Analyzer increases process as more data loaded, using only stop
-
Hi. I've developed an analyzer that uses a data list with 1700 stocks. Each stock has a pandas dataframe with information of his latest ticks OHLC and some indicators. All this information is created outside of cerebro.
At stop method I look for different conditions, as for example if today's close is above the close of three days ago.
As the length of each stock dataframe increases, the process time of the cerebro.run is worse (by seconds). I don't understand why does it happen if at stop I am iterating only the stocks, not each row of their pandas.

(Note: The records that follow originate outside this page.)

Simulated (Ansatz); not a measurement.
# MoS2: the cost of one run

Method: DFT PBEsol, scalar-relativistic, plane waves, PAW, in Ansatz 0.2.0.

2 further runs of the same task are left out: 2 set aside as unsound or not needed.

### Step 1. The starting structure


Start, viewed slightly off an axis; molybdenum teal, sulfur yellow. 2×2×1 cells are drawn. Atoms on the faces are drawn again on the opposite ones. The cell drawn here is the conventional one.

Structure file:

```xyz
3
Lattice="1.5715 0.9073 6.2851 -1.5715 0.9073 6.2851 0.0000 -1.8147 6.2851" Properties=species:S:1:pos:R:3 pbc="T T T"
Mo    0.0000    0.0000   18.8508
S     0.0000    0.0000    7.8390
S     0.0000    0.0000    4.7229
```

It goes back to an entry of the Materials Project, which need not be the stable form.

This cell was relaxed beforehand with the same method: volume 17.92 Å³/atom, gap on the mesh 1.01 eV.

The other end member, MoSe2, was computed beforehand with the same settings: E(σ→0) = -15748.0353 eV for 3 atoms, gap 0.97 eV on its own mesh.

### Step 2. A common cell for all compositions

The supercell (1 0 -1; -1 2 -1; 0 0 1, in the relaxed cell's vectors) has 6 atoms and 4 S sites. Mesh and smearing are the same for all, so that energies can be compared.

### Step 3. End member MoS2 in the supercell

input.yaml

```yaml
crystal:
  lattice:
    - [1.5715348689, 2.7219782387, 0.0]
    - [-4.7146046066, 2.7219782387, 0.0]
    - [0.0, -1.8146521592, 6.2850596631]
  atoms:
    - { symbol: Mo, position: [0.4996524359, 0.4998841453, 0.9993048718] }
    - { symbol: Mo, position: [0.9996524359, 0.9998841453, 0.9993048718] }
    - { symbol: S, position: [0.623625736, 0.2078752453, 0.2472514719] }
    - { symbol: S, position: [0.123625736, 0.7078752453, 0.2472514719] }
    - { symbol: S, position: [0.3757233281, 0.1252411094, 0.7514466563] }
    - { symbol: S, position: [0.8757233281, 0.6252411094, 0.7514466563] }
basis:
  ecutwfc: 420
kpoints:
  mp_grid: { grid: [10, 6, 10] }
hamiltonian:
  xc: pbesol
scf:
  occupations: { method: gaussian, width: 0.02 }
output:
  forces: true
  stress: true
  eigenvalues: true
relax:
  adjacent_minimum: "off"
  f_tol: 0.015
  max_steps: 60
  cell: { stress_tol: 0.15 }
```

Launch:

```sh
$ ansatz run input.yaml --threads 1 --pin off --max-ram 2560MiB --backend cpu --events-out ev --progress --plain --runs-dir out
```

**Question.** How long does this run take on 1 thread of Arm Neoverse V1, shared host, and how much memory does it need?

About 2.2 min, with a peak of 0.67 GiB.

How can improve the process time? (I've tried to define 'next' with pass, ...).
The process is:
- For all symbols I've in a database, I load their ticks and compute his indicators
... df['rsi'] = btalib.rsi(df, period=14).df df['atr'] = btalib.atr(df).df df = df.tail(5) data_list.append((df, symbol))
- This datafeed is added at cerebro:
def execute_analysis(data_list, queries): start_time = timeit.default_timer() cerebro = bt.Cerebro() for i in range(len(self.data_list)): data = PandasData( dataname=data_list[i][0], # Pandas DataFrame name=data_list[i][1] # The symbol ) cerebro.adddata(data) cerebro.addanalyzer(ScreenerAnalyzer, _name="screener", queries=queries)
- The run analyzer has only defined the method 'stop':
class ScreenerAnalyzer(bt.Analyzer): def stop(self): print('{}: Results'.format(self.datas[0].datetime.date())) print('-'*80) self.rets = list() for i, d in enumerate(self.datas): ...
-
Hi, again. Sorry, but I am stuck. Anyone has any suggestion?
-
No sure I fully understand your confusion - but it is probably my confusion after all.
The basic thing is that
Cerebro.run
will iterate through all of your datas' dataframes anyway - regardless of whether or not you are implementingnext
orstop
in your strategy/analyzer or just leave the defaultnext
orstop
implementation (which does nothing btw) in the corresponding inherited classes. So if the size of the dataframe increases so will the time it takes to iterate it.Is it what you've been missing? or is it me that doesn't understand your question?
-
@vladisld My goal is to find stocks by technical indicators and other conditions (integrated in a React web app). My first implementation was to use a single cached pandas dataframe with one row for each stock. Each row had all the information needed for each stock (ATR, ATR(-1), ...). Each search lasted between 1 and 2 seconds.
As I discovered Backtrader I liked a lot his architecture so I migrated everything to it. Now the query lasts 7-8 seconds, but if I increase one day the information for each stock dataframe, 1 second is increased (more or less).
Are you telling then that all dataframes are iterated? I would like to create all information before run, so I can get information directly at stop.
Thanks a lot for your support.
-
Backtrader is working best for, well... back testing. So, neutralizing its main functionality in order to just iterate over all symbols just once seems to be sub optimal. I doubt it was designed for this scenario.
IMHO it is better to just use native pandas/numpy apsi for whatever algo you are using for symbol selection.
-
@vladisld OK, thanks for the explanation. I'll revert to my first solution with pandas.